Show that $G=\{0,1,2,3\}$ over addition modulo 4 is isomorphic to $H=\{1,2,3,4\}$ over multiplication modulo 5
My solution was to brute force check validity of $f(a+b)=f(a)f(b)$ for all $a,b\in\{0,1,2,3\}$ where i took $f(x)$ as $f(x)=x+1$. I would like to know if there's a more elegant way?
Both are cyclic groups of order 4. This is enough to say they are isomorphic because all cyclic groups of order $n\in\mathbb{N}$ are isomorphic to $\mathbb{Z}_n$, but the general idea is that you're mapping one cyclic generator to another.
Notice that $1$ generates $G$ and $2$ generates $H$. So now define $\phi:G\rightarrow H$ as $\phi(a)=2^a\pmod5$. Then $\phi(a+b)=2^{a+b}\pmod5=2^a2^b\pmod5=\phi(a)\phi(b)$. Thus, $\phi$ is operation-preserving. I'll leave it up to you to show that $\phi$ is bijective.
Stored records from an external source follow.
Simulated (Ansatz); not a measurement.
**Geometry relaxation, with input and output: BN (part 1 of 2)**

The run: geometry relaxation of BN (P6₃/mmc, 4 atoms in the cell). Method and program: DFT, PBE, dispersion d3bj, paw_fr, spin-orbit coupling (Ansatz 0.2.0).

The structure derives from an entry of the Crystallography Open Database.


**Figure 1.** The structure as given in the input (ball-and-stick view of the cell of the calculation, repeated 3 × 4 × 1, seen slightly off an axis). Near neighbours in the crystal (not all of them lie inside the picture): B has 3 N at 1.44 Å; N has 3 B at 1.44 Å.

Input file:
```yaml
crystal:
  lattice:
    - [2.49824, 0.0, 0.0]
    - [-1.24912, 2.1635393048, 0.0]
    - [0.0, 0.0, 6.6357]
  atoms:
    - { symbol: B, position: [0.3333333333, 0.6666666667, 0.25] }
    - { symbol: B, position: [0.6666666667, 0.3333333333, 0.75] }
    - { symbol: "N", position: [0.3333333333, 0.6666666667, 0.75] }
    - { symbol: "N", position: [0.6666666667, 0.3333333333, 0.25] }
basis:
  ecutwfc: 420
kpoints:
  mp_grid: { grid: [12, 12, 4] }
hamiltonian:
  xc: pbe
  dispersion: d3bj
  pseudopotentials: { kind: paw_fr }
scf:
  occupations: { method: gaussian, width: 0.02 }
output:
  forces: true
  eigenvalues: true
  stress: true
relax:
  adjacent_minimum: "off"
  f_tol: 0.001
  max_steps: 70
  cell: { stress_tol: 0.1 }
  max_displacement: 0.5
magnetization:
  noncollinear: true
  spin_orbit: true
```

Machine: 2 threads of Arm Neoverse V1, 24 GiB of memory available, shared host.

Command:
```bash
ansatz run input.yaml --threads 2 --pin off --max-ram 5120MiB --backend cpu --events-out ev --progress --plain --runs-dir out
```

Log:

In general, you need to prove the existence of a bijective homomorphism between the two groups.
In practice, there is only one cyclic group of each order, $\Bbb Z_n$. Here can use that fact to establish the result.
To wit, $\Bbb Z_p^\times$ is known to be cyclic of order $p-1$.